Thursday 5 September 2024

How to get your poetry published


With two new anthologies about to be published by Wheelsong Books, I'm sure there will be many in the groups who would like to know how best to get their poems selected. Will your poems be chosen for publication by the panel? Well, it all depends if your poetry is good or bad poetry. If there is such a thing as bad poetry (and many would argue there is! Boring has something to do with it) then there must be characteristics that make it so bad. In this briefing, I want to show you some reasons why in the past, some poems have failed to be selected for publication in the Wheelsong Poetry Anthologies

Firstly, to get into an anthology, your poetry should not be lengthy. It should be comparatively brief, normally no longer than one page of text. The publisher is constrained by page count. The more pages a book contains, the more expensive it is to publish. Wheelsong Anthologies are generally between 240-300 pages in length. We like to keep the costs down so everyone can afford to buy a copy. 

Tip 1: Submit brief poems that are no more than 50 lines at the very most. Shorter poems will be favoured over longer ones. 

Most poets don't tend to read poems by other writers. This is a sure-fire way to get stuck in a rut and to keep on churning out the same old same old. If they do read other poets' work, they tend to read old, dead poets rather than living, contemporary poets. This encourages them to become obsessed with archaic language, especially thee, thou, hast and any other kind of bygone vocabulary. And when they get this wrong, oh boy, do the get it wrong! It's embarrassing, and it causes me to move on without reading. Also, if you're wanting to excel in the spoken word kind of poetry, then you'll need to write in contemporary language that your audience will easily recognise and identify with.

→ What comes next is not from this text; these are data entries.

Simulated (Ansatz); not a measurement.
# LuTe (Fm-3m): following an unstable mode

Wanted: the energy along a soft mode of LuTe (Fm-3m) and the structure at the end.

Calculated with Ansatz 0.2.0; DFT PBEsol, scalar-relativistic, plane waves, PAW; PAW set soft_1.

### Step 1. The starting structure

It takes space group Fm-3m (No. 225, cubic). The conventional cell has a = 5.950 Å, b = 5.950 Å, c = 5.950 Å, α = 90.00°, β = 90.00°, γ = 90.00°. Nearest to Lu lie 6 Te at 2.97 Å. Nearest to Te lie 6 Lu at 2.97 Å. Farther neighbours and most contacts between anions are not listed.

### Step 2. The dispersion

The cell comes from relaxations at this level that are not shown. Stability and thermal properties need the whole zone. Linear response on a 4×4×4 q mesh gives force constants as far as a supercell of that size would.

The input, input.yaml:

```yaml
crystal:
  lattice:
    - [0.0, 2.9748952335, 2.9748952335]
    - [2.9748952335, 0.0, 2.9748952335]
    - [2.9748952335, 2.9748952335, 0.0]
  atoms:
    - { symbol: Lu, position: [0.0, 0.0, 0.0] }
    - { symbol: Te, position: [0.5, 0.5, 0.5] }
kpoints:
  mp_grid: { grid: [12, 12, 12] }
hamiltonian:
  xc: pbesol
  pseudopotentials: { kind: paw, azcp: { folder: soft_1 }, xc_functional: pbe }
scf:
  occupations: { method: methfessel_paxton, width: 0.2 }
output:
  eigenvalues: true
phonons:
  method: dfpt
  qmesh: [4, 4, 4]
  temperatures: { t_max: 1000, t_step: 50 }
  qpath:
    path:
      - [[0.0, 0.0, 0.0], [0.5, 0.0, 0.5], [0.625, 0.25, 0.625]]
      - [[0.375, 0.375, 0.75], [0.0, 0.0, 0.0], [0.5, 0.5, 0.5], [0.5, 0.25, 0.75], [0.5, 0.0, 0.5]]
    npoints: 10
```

Tip 2: Read widely, not just the dead poets, but the living ones as well! Try to pick up ideas from the many and varied ways poets of today construct their poetry. It will be an eye opener, and I guarantee you will never regret it. Best thing you can do is buy a copy (or more) of a Wheelsong Poetry Anthology, and check out the quality, themes and format of the poems that were selected.

Next, here are a few things you should definitely avoid:

Boring poetry uses sing-songy rhythm and forced (gratuitous) rhyme. Forced syntax doesn't do any favours for your reputation. Losing your reader because your rhymes don't make any sense - or worse - because they become completely predictable - is a great way to destroy your credibility. I recently made a comment about gratuitous rhymes. I was surprised when people took up the erroneous idea that I had said rhyming was bad. I didn't say that. I said that bad rhyming is bad. There's a difference. But people hear what they want to hear I guess...

Tip 3: If you can, write poetry that is free-form, and avoid rhyming if you feel it is constraining your creativity. If you are determined to stick to fixed form poetry with strict rhyming schemes, then experiment with rhyming that is unpredictable. I recently rhymed "Avoid them" with "I Siegfried and Royed 'em". I rhymed the entire phrase rather than just the end word. Experiment. You have nothing to lose. 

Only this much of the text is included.